The Wishing Hill can be purchased at Barnes & Noble and links below:
http://tinyurl.com/mnwlou8 and authorhollyrobinson.com/:
Feeling Creatively Blocked? Turn Off the Noise in Your Head!
by Holly Robinson
by Holly Robinson
We all have mornings like the one I had today: making
breakfast, using the cattle prod to get kids off to school, kitchen cleanup,
laundry, email, texting, phone call to the car mechanic, phone call to the
insurance company—and all BEFORE we go to work. Is it any wonder we have
trouble turning off the noise in our heads long enough to feel creative?
Thanks to our handy phones, which can do everything but
drive our cars, it’s getting harder to hear our own thoughts, and becoming
nearly impossible for us to feel creative. If we’re not keeping up with our
virtual lives as well as our actual physical ones, we feel like failures. Yet, the
more we scramble to keep up, the worse that ugly static sounds in our minds,
obscuring our thoughts and making it impossible to tap deep enough into our
souls to produce new work.
Luckily, this past weekend I stumbled across an amazing
essay in the May/June 2013 issue of Poets and Writers magazine. That piece,
“The Calm Before the Calm: Silence and the Creative Writer” by Daphne Kalotay,
hit home for me because she wrote it while waiting for her new novel, Sight
Reading, to be published by HarperCollins. I’d been biting my nails prior to
the publication of The Wishing Hill by NAL/Penguin, valiantly seeking refuge
where I usually do: in writing something new.
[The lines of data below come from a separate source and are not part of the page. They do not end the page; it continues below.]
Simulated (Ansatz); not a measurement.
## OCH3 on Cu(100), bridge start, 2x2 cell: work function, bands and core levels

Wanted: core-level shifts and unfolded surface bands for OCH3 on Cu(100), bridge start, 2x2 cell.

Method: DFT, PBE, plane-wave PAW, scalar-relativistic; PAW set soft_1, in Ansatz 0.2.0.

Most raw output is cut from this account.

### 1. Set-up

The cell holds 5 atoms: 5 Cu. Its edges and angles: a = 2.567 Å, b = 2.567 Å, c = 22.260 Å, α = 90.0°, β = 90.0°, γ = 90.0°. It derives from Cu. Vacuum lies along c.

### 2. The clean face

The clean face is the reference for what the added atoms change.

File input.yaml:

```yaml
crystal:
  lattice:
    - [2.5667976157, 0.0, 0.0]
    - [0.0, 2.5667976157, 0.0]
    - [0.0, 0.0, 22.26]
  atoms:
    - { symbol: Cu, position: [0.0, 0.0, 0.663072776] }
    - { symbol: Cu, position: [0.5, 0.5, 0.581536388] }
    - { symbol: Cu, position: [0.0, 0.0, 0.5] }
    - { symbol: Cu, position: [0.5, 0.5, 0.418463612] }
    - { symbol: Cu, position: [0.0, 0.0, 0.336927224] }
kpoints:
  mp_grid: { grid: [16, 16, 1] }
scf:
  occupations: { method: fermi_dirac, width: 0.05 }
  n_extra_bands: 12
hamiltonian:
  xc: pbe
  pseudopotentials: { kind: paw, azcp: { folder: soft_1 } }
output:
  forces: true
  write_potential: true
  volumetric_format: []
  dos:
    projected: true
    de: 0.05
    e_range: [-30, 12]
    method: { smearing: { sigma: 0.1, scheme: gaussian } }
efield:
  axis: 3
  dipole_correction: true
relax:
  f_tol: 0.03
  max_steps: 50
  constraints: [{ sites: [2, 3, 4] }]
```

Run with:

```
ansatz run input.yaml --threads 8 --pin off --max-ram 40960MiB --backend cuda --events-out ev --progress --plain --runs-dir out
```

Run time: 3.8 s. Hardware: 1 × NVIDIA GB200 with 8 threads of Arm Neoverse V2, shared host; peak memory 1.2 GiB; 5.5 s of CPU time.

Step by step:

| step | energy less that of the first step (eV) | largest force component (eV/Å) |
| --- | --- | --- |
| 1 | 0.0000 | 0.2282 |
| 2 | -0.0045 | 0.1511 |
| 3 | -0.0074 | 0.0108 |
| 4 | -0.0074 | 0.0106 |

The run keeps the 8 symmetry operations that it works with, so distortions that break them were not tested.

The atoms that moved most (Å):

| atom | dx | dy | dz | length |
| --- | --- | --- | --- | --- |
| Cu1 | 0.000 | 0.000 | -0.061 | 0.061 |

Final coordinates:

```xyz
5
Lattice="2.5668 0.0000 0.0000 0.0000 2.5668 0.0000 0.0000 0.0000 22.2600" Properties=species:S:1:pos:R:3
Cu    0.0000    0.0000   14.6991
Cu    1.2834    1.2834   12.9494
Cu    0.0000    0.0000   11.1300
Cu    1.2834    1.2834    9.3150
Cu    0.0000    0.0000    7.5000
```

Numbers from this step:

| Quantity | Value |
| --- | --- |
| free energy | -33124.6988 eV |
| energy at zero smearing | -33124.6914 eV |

But I was having a problem: I couldn’t concentrate. It
wasn’t just because of the usual writer’s crisis-in-confidence, but because
it’s the end of the school year and, as any working parent knows, June is a
nightmare of activities, events, final exams and graduation parties which all drop
you headlong into summer, where your free time is sliced, chopped and grated
tiny bits. I’m also supposed to be promoting my book.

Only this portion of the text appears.